Friday, April 20, 2007

I told you so

For weeks, I've contended that the Congressional Democrats' tinkering with war-funding legislation, by inserting various withdrawal benchmarks and the like, would eventually backfire, leaving Bush with the assertion that the Democrats are endangering the troops. Indeed, even in the face of a threatened veto, the Democrats are backing down on the pending legislation; and--as I've long argued--if Bush does veto any eventual bill, the Congress will sheepishly send him a bill without strings. Result: Bush will look "strong" and Congress will look like the dweebs they are.

I saw this coming. Why didn't they?

Thursday, April 19, 2007

I'm not worried

because after mistakes like this, I'm sure software programs will never take over the art of writing.

(Or maybe I should be worried, in case they do.)

Wednesday, April 18, 2007

No way, Jose

There are few issues (well, maybe, not so few) where there's a black and a white. But here's one: a Senate bill that permits (doesn't even require) the Social Security Administration to bargain with drug makers over prices.

Who on Earth could vote against that? Well, apparently, enough Republicans to maintain a fillibuster. How mean-spirited, how obviously "bought and paid for" can a politician be?

Tuesday, April 17, 2007

Once again, Pat Buchanan is right on

I despised him during Watergate (he was an assistant to Nixon), but I gotta tell ya, his columns about the war in Iraq and the evil and corruption of the neocons are written as if by me, except that he's got loads of history, having lived much of it.

This essay about Wolfie is wonderful, all except the part about US cessation of foreign aid. I agree we should be more circumspect with such aid--we could save a couple of billions a year if we discontinued military aid to Israel, for example--but we need to continue to share our abundance with the underdeveloped nations.

But otherwise, I love watching the paleoconservatives (Buchanan's word) chew up the neoconservatives. If this keeps up, whoever gets the Democratic nomination for President will carry every state except those that seceded in 1860, and maybe even Florida. And the Congress will be so heavily Democratic that it may be able to right our ship of state.


The district court judge in the AIPAC espionage trial has ruled that the evidence must be presented in public, not held secret as the US Attorney had argued. We may at last have coverage of the degree to which Israel has infiltrated our intelligence and government apparatus. At least we'll no longer be frozen out of the slightest inquiry into the conduct of our "ally." (This assumes that the US government proceeds to trial on this basis. I wouldn't be surprised at an interlocutory appeal to delay or reverse the trial court's ruling, or, for that matter, a dismissal of charges by the government on grounds of "national security.")

My favorite line of the judge's ruling: "Justice must not only be done; it must also be seen."

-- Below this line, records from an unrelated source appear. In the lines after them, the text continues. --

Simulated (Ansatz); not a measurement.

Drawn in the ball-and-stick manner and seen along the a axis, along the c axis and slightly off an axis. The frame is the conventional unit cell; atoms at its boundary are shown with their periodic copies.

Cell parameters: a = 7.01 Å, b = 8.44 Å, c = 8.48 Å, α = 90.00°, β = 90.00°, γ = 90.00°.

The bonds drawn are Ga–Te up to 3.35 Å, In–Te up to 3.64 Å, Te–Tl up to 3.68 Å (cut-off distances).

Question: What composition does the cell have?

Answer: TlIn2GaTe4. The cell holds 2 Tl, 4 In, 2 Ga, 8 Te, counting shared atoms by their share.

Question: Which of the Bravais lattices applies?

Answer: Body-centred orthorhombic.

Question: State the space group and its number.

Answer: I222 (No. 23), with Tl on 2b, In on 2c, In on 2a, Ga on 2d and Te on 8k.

I wouldn't put it past them

So, the Senate has determined to delay Gonzales' appearance until Thursday on account of the shootings at Virginia Tech. The killer was apparently a Korean student, who committed suicide after his rampage. Am I crazy for wondering if somebody in the administration hired him, just to gain a brief respite from the ceaseless barrage of scandal, and two more days for Gonzales to rehearse?

Yeah, I thought so.

Gosh, I wonder why

we in the U.S. don't get al-Jazeera TV. Could it be "political pressure"? Never, not in the good ol' U S of A, where freedom reigns.

Monday, April 16, 2007

South America, anyone?

Chavez in Venezuela, Morales of Bolivia, Correa of Ecuador, Bachelet of Chile and to a lesser extent Lula of Brazil (not to mention Chavez of Nicaragua in Central America)--socialists/progressives all. And if the latest referendum in Bolivia is any indicator, they hold overwhelming popular support.

All my adult life the nations to the south of us (except, of course, Cuba) have been ruled by various American-backed dictators and regimes. There's a distinctly liberating feel to them now, that the populace is taking control of its destiny, its allegiances and its resources. Wouldn't it be wonderful if other nations south of the equator (in Africa, especially) would join them?